Note: all checks performed are case-insensative (including regexp), also note all checks work on utf-8 data (length is characters not bytes), finally: for all field checks, if the form didn't contain the specified field, the submission can not match the rule by that field (ever); this means that only some forms ask for a field, a rule only applies to submissions from forms which contained that field.

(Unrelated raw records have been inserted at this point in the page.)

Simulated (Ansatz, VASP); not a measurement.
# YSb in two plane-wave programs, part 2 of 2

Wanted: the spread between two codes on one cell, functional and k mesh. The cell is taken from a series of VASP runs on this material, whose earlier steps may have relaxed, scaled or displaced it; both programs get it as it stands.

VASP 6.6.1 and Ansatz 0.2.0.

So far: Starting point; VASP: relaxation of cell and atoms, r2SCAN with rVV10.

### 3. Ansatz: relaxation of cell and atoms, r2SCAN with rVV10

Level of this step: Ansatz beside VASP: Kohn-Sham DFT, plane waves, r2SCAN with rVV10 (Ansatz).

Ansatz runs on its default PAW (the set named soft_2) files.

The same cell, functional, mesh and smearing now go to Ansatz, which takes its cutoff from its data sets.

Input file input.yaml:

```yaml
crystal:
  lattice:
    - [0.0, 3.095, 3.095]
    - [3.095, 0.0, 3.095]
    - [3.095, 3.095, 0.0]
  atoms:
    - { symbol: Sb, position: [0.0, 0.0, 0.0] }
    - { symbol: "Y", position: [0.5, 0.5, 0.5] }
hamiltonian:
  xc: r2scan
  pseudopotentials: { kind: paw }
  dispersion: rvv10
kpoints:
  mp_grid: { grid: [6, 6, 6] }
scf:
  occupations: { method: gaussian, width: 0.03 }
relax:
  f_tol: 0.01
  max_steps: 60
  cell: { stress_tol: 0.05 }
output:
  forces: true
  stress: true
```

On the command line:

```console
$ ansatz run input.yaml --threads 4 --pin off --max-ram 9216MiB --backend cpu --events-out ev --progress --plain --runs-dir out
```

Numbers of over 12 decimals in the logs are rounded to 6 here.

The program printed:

Example: two forms, both have "email", but only one has "phone", a rule which gives points for a "missing" "phone" will not give points to any submission from the form without a "phone" field.

Example scoring.php:

return [
    [
        // if either field contains either string, the submission will be graded as "ignore"
        'name'   => 'name/org has url',
        'score'  => 10000,
        'fields' => ['full_name', 'company'],
        'check'  => 'contains',
        'values' => ['http://', 'https://'],
    ],
    [
        // if the email field is not a valid email, the submission will be graded as "junk"
        'name'   => 'email is invalid',
        'score'  => 1000,
        'fields' => ['email'],
        'check'  => 'email',
    ],
    [
        // if the phone field fails the regular expression, the submission will be graded as "review"
        // this regexp assumes phone is unformatted and is a 10 digit North American phone number.
        // see: https://en.wikipedia.org/wiki/North_American_Numbering_Plan
        'name'   => 'phone is invalid',
        'score'  => 100,
        'fields' => ['phone'],
        'check'  => 'not_regexp',
        'values' => '^[2-9][0-9]{2}[2-9][0-9]{6}$',
    ],
    [
        // if any field is empty, the submission will be graded as "quality"
        'name'   => 'a field was left empty',
        'score'  => 10,
        'fields' => true, /* all fields (including property "message") */
        'check'  => 'is_empty',
    ],

    // if a submission passes all of these rules it will be graded as "perfect"

    // it is also possible to improve the score with rules that improve the score
    [
        // if the ip geo-location country is USA, the submission may be upgraded from "quality" back to "perfect"
        'name'     => '[positive] ip_address country is USA',
        'score'    => -10,
        'property' => 'ipAddress.country',
        'check'    => 'contains',
        'values'   => ['United States'],
    ],

    // it is also possible to limit the maximum score
    [
        // if form submission seems to have originated from paid marketing, the submission may be upgraded
        // from "review"/"quality" to "perfec" and disallow grades of "ignore" and "junk".
        'name'     => '[positive] has utm_source',
        'score'    => -100,
        'property' => 'hasUtmSource',
        'check'    => 'is_bool',
        'values'   => true,
        'limit'    => 999,
    ],
];

Accounts

In your processing, if you want to store supplemental information, one place that can be done is at the account level. All use of the account and account_fields is left up to you, since it is business specific logic.

For example, after I push quality submissions into my CRM, I get some Account meta data, so I can include that in an Discord chat:

global $submission; // quality Submission just pushed into CRM
$record = ['id' => '<EXTERNAL_UUID>', /* data from CRM, including "id", among other things */ ];

/* find account, so we can store extra information into our database */
if (!$submission->account) {
	$account = Account::firstOrCreate(['external_key' => $record['id']]);
	$submission->account()->associate($account);
	$submission->save();
} else {
	$account = $submission->account;
}

/* store extra information into our database */
foreach ($record as $key => $value) {
	$account->setField($key, $value);
}

/* mark the submission as externally synced */
$submission->synced = true;
$submission->save();